August 14, 2024 1 min read

Delta Lake Everywhere: The Universal Table Format

Delta Lake Microsoft Fabric Data Lake Open Source Table Format

Delta Lake has become the de facto standard for lakehouse table formats. Microsoft Fabric’s native support for Delta Lake enables interoperability across platforms while providing ACID transactions, time travel, and schema evolution.

Why Delta Lake?

┌─────────────────────────────────────────────────────────────┐
│                    Traditional Data Lake                     │
│                                                              │
│  ┌──────────┐  ┌──────────┐  ┌──────────┐  ┌──────────┐    │
│  │ Parquet  │  │  JSON    │  │   CSV    │  │   ORC    │    │
│  │  Files   │  │  Files   │  │  Files   │  │  Files   │    │
│  └──────────┘  └──────────┘  └──────────┘  └──────────┘    │
│       │             │             │             │           │
│       └─────────────┴─────────────┴─────────────┘           │
│                           │                                  │
│                    No Transactions                          │
│                    No Schema Enforcement                    │
│                    No Time Travel                           │
└─────────────────────────────────────────────────────────────┘

┌─────────────────────────────────────────────────────────────┐
│                      Delta Lake                              │
│                                                              │
│  ┌──────────────────────────────────────────────────────┐   │
│  │              Parquet Files + Delta Log                │   │
│  │                                                       │   │
│  │   data/                                              │   │
│  │   ├── part-00000.parquet                             │   │
│  │   ├── part-00001.parquet                             │   │
│  │   └── _delta_log/                                    │   │
│  │       ├── 00000000000000000000.json                  │   │
│  │       ├── 00000000000000000001.json                  │   │
│  │       └── 00000000000000000002.checkpoint.parquet    │   │
│  └──────────────────────────────────────────────────────┘   │
│                           │                                  │
│                    ACID Transactions                        │
│                    Schema Evolution                         │
│                    Time Travel                              │
│                    Audit History                            │
└─────────────────────────────────────────────────────────────┘

Delta Lake in Microsoft Fabric

Native Delta Support

# All Fabric lakehouses use Delta Lake natively

# Create Delta table
df = spark.createDataFrame([
    (1, "Alice", "Engineering"),
    (2, "Bob", "Sales"),
    (3, "Carol", "Marketing")
], ["id", "name", "department"])

# Save as Delta table
df.write.format("delta") \
    .mode("overwrite") \
    .saveAsTable("employees")

# Or save to Files folder
df.write.format("delta") \
    .mode("overwrite") \
    .save("Files/raw/employees")

# Verify it's Delta
from delta.tables import DeltaTable

print(DeltaTable.isDeltaTable(spark, "Tables/employees"))  # True

Schema Evolution

from delta.tables import DeltaTable
from pyspark.sql.types import *

class DeltaSchemaManager:
    """Manage Delta Lake schema evolution."""

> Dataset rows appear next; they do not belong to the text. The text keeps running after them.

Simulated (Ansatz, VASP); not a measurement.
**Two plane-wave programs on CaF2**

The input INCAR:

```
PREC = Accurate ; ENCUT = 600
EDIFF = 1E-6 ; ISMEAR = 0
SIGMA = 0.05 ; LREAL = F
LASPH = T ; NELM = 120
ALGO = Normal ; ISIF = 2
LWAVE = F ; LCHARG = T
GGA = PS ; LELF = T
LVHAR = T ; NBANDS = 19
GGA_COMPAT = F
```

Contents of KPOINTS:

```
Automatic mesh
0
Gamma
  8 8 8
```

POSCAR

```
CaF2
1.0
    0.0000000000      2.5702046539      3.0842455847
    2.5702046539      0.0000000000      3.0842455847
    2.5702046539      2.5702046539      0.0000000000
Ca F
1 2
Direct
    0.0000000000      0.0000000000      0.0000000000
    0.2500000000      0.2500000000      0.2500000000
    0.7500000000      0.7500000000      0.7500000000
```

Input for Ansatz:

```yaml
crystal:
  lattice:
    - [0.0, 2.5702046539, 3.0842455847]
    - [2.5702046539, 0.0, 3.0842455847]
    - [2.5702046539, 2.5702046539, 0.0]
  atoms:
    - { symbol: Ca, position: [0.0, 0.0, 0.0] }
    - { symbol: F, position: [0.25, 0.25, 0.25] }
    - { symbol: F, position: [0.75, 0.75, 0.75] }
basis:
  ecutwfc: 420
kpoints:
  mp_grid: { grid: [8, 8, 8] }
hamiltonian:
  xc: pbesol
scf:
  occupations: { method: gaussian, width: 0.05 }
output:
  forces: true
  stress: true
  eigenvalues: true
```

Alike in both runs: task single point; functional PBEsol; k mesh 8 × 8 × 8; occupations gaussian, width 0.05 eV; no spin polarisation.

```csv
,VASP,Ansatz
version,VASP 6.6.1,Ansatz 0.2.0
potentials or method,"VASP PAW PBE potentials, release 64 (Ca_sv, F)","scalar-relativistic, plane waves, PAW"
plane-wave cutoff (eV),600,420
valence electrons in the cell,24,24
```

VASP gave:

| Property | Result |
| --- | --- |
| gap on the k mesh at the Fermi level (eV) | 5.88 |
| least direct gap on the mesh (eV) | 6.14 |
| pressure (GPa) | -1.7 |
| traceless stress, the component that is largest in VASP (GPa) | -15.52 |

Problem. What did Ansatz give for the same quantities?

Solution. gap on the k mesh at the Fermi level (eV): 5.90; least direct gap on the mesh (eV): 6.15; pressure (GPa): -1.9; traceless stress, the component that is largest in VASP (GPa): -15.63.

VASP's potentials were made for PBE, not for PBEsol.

    def __init__(self, spark, table_path: str):
        self.spark = spark
        self.table_path = table_path
        self.delta_table = DeltaTable.forPath(spark, table_path)

    def get_current_schema(self) -> StructType:
        """Get current table schema."""
        return self.delta_table.toDF().schema

    def add_column(self, column_name: str, data_type: DataType):
        """Add new column to schema."""

        # Delta handles this automatically with mergeSchema
        df_with_new_col = self.delta_table.toDF().withColumn(
            column_name,
            lit(None).cast(data_type)
        )

        df_with_new_col.write.format("delta") \
            .mode("overwrite") \
            .option("mergeSchema", "true") \
            .save(self.table_path)

    def evolve_schema_on_write(self, new_df):
        """Write data with schema evolution enabled."""

        new_df.write.format("delta") \
            .mode("append") \
            .option("mergeSchema", "true") \
            .save(self.table_path)

    def overwrite_schema(self, new_df):
        """Completely replace schema (use with caution)."""

        new_df.write.format("delta") \
            .mode("overwrite") \
            .option("overwriteSchema", "true") \
            .save(self.table_path)

# Usage
schema_manager = DeltaSchemaManager(spark, "Tables/employees")

# Check current schema
current = schema_manager.get_current_schema()
print("Current columns:", [f.name for f in current.fields])

# Add new data with additional column
new_employees = spark.createDataFrame([
    (4, "David", "Finance", "2024-08-14")
], ["id", "name", "department", "hire_date"])

schema_manager.evolve_schema_on_write(new_employees)

Time Travel

class DeltaTimeTravel:
    """Time travel operations for Delta tables."""

    def __init__(self, spark, table_path: str):
        self.spark = spark
        self.table_path = table_path

    def read_at_version(self, version: int):
        """Read table at specific version."""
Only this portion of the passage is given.